Stephen, thank you so much for joining me,

Stephen Janis:

Tay, thanks for having me. I appreciate it.

Taya Graham:

First, Stephen, we have been trying to get this video for over two years, but the state’s ombudsman, the official of last resort when the keeper of records, in this case the police department, refuses to release those records. So this ombudsman gave us some very troubling reasons for not releasing the body camera footage. Can you talk about it?

Stephen Janis:

It was almost like we were talking to the police department, which it turns out we were, because I did a little research. Now this ombudsman is, you said it’s supposed to be the person of last resort, you appeal to when your MPI request is turned down. But she ended up making the argument that releasing this body-worn camera before Newberg was sentenced would prejudice the judge.

Now this is evidence, so this is very strange. So I did a little background check and it turns out the ombudsman is actually under the auspices of our Attorney General. In other words, our ombudsman represents law enforcement, and that’s exactly what went down when we spoke to her.

Taya Graham:

So do you think the release of the video prior to sentencing would’ve affected that outcome that Newberg did not receive jail time?

Stephen Janis:

Okay, Tay, I’m going to be a bit of a skeptic and say the judge wouldn’t have done anything, but the public would’ve seen it, and perhaps that would’ve put pressure on the justice system to do its job in this case, which I think is to hand out a fair sentence based on the crimes committed, which were extensive. S.
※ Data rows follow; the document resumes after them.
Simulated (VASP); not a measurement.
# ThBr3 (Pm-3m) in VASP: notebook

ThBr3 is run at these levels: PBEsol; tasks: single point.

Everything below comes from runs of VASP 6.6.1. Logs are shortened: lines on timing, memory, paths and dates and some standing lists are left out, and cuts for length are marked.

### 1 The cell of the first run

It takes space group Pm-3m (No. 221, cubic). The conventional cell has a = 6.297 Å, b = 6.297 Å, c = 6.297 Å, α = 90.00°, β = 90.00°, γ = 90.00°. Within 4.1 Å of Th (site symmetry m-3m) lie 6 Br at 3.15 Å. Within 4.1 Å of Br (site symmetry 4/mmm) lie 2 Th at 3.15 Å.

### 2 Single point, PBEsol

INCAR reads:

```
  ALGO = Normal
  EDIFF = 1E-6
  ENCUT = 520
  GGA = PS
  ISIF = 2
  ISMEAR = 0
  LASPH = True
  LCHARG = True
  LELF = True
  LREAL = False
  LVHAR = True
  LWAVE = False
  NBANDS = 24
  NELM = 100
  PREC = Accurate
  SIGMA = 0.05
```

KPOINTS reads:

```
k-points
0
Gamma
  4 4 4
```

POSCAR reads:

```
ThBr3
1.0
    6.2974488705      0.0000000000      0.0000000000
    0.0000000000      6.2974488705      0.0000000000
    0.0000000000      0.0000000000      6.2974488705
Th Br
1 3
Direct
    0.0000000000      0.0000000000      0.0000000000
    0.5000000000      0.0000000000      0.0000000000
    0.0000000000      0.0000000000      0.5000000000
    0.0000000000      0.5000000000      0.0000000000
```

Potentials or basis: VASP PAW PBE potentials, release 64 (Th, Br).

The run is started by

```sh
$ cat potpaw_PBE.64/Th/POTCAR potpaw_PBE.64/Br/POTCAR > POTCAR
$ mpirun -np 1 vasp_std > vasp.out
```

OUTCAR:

O I think the judge had already decided he was not going to give Newberg anytime, which he didn’t. But I think if the public had seen it and there was public pressure, it would have made a big difference.

Taya Graham:

I thought the video was a good example of why there is really no such thing as a minor arrest. What’s your take?

Stephen Janis:

Well, it’s amazing because as you watch the video, and as we just showed it, there’s a young woman who’s trying to retrieve the keys for the truck from one of the young men he arrested, and then Newberg hassles that woman and threatens her with arrest. But the point is that he’s got his keys, they take his possessions, and then they’re going to tow the truck.

So a family, for an illegal arrest, is out of its transportation for who knows how long they have to pay to get it back. So as you can see, one arrest can sow chaos throughout an entire family and the community. I think this is a perfect example.

Taya Graham:

Interestingly, Baltimore has returned to a form of quality of life arrests. How is that working out?

Stephen Janis:

Well, I would call Zero Tolerance life. They’ve been writing summons for people supposedly who commit quality of life arrests like drinking on a sidewalk or spitting on a sidewalk. There haven’t been that many citations written. Almost none, actually. It’s just really performative and I think it shows again that law enforcement can’t solve complex social problems like poverty in Baltimore, or crime, or whatever. You need the community and the people.

Taya Graham:

The Baltimore Police Department has been rocked with a series of scandals, including the Gun Trace Task Force, which was eight officers who robbed residents, dealt drugs, and stole overtime money right out of the taxpayer’s wallets.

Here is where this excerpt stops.